I absolutely agree with everyone that this isn't a feasible plan--the times when you'll get high returns on cash (or equivalents) tend to correlate with times of high inflation, so you'll still be losing money in real dollars.
No, the scenario in the OP doesn't always work (5% return on 1MM, if you're withdrawing 3.5%), due to inflation.
If you don't trust the market and you want to live off of interest baring accounts you're going to have to save a very long time. I don't care to do any of that math for you bc its a waste of time IMO.
I'll do some of the math on that, because it sounds fun!
Let's look at it a few ways:
1) Let's figure out how high of a return would we need on our cash if we wanted to get the same success rate as a standard portfolio.
If I assume a 4% SWR (25x expenses saved up), and assume a 100% cash portfolio, and use historical inflation rates
Assumed Rate of Return on Cash | | Success Rate |
1% | | 12.93% |
2% | | 25.86% |
3% | | 31.9% |
4% | | 38.79% |
5% | | 72.41% |
6% | | 84.48% |
7% | | 88.79% |
8% | | 99.14% |
Even if you could get 7% return on your cash, year after year, every year for 30-years (won't happen), you're STILL at a success rate (89%) lower than a simply 75/25 portfolio.

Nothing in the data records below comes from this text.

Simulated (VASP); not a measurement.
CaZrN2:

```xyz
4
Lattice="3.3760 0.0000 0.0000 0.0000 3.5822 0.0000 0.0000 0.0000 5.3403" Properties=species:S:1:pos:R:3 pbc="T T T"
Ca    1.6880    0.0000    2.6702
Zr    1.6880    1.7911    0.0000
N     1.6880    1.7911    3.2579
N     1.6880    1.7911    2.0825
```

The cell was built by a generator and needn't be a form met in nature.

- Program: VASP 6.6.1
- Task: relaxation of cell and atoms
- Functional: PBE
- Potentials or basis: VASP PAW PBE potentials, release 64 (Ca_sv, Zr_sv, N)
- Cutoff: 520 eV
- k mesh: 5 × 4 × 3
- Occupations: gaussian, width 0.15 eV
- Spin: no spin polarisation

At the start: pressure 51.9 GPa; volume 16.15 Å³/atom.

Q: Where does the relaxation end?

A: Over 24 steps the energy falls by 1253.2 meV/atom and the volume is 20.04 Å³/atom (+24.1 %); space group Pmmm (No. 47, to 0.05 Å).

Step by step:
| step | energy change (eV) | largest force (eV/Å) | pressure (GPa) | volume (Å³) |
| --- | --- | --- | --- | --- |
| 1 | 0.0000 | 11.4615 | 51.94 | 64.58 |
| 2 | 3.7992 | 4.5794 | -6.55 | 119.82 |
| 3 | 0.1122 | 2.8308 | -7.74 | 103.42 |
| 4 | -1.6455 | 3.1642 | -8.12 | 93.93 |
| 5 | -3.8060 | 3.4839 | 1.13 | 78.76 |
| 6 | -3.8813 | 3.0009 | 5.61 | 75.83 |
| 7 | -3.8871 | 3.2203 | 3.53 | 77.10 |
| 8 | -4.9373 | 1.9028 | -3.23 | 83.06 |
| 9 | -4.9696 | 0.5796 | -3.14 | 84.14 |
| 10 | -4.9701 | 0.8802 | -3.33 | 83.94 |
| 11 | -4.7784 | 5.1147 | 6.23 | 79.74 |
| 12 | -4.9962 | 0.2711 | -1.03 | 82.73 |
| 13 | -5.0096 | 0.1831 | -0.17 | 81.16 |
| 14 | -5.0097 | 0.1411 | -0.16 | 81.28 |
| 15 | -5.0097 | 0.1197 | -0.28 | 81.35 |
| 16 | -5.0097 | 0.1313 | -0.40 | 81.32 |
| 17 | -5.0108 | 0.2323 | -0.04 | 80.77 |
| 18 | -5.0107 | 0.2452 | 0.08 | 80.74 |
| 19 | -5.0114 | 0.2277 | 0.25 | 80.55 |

2) Looking at the scenario posed in the OP (1MM, 5% return on cash, 35k annual spend, historical inflation), it has an 84.48% success rate (coincidentally(?) the same as getting 6% but spending 40k from our table above). Still a lower success rate than a standard stock/bond mix, and again, the liklihood of getting 5% every year for 30 years seems low.
3) Looking at what WR we'd need to use, assuming various rates of return, in order to get a 95% success rate:
Assumed Rate of Return on Cash | | Withdrawal Rate to Have 95% Success | | Amount Needed to Save | |
1% | | 1.5% | | 66x expenses |
2% | | 1.78% | | 56x expenses |
3% | | 2.1% | | 48x expenses |
4% | | 2.44% | | 41x expenses |
5% | | 2.82% | | 35x expenses |
So rather than saving up 25x expenses, to get a 95% success rate, as you would with a equities/bond portfolio, if you want a similar 95% success rate with cash, you'd instead need to save between 35x and 66x your expenses (depending on if you got between 1% and 5% return on your cash).
In other words, you'll likely need to save up twice as much as you would otherwise. That's a lot of years of your life to give up, rather than learning and becoming comfortable with investing in equities, and with volatility.